18 deg F, an inch or two of new snow, wooden HeadT skis, Extra Blue wax.
Mike or Paul groomed sometime over the weekend, probably Mike since the Yankee Boy trail was not groomed. It's hard to groom its steep ups & downs, sharp twists & turns.
It's that time of the season when skiing becomes like breathing. Creature of habit that I am, I wake, peek out the window to check for new snow, brew my coffee, drop four waffles in the toaster, and decide which skis are right. Then it's eat, read the paper, wax the skis, lace the boots, and go. Once on the trails, though, the routine falls away. You can't langlaufen on the same snow twice, as Heraclitus the great crosscountry skier put it.
During my year of living and researching in the Germanies, I often heard the expression "leben ist leben." In German, of course, the capital "L" in Leben would define the word as the noun or state of being "Life," whereas the lower case "l" would define the word as the verb or process "living." To the ear, especially in a bar surrounded by philosophers ("Bierplaudereien"), you can't tell "L" from "l."
And so have I often puzzled over this expression. That's probably the whole point of it--to make you puzzle, much like Heidegger's Being (Seing) and being (sein).
Life is Life. Living is Life. Life is living. Living is living. Hmmm....
Given that German is unlikely to put the verb first, we can eliminate "Living is Life" and "Living is living."

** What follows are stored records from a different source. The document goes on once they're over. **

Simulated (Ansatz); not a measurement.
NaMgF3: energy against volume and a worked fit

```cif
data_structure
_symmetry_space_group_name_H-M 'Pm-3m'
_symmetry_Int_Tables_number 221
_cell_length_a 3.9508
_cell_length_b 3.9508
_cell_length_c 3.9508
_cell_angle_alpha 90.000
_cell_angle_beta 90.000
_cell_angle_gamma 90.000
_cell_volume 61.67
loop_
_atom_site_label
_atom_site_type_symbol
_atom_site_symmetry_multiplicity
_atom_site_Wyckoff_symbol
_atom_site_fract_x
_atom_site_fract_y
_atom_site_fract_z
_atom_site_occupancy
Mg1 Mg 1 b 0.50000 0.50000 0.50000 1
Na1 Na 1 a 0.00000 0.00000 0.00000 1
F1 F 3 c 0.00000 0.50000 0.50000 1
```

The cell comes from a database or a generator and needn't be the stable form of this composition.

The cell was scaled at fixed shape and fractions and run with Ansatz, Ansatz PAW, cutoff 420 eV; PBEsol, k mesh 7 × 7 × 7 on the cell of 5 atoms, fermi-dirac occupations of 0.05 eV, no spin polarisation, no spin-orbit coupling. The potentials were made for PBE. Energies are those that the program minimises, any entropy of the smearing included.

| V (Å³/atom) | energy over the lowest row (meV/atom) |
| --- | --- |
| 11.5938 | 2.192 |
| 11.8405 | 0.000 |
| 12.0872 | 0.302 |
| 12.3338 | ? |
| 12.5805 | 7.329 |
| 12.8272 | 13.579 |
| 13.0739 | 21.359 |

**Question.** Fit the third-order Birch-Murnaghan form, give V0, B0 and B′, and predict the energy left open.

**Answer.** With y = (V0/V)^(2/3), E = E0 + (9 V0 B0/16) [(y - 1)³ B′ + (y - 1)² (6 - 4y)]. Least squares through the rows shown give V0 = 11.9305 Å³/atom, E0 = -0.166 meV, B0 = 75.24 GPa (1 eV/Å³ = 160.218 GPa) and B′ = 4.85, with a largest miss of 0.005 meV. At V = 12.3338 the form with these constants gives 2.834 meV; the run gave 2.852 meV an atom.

So that leaves us with "Life is Life" and "Life is living." My (ehemalige) East German friends decidedly came down on the side of "Life is living." Life is about doing (and being done to), experiencing, active engagement. I like this version. It emphasizes the process as opposed to the product. Life is about the zen of bobbing along in life's flow, if you will. Critics might argue that this version is the sort of life a dog leads, with little sense of planning, purpose, or intention.
Usually when the expression is written out, however, it is "Leben ist Leben," i.e. life is life. This could be interpreted to mean that life is about making (and being made), producing, final results. The critic in me would argue that this version is much too static; in dwelling on what the world (including life) is, we lose the sense of how the world is, we lose the sense of our active relationship with the world (including life).
This latter sense can lead us to live entirely too much within our own head. I have a friend like this. If he reads a book about skiing, then he believes that he "knows" skiing. His primary relationship to the world is through a sort of ongoing mental fanatasy. I'm not sure that actually doing something really matters to him. As long as he can imagine it, think about it, and hear others tell about it he seems satisfied. Living vicariously, but without any sense that it is a vicarious existence.
Very Platonic, this belief that by knowing the idea you know the thing or all actual instantiations of the thing. Life is Life--a sort of abstract supreme concept.
Well, time for the downhill run and I need to get into the flow. Leben is leben. Tschuss.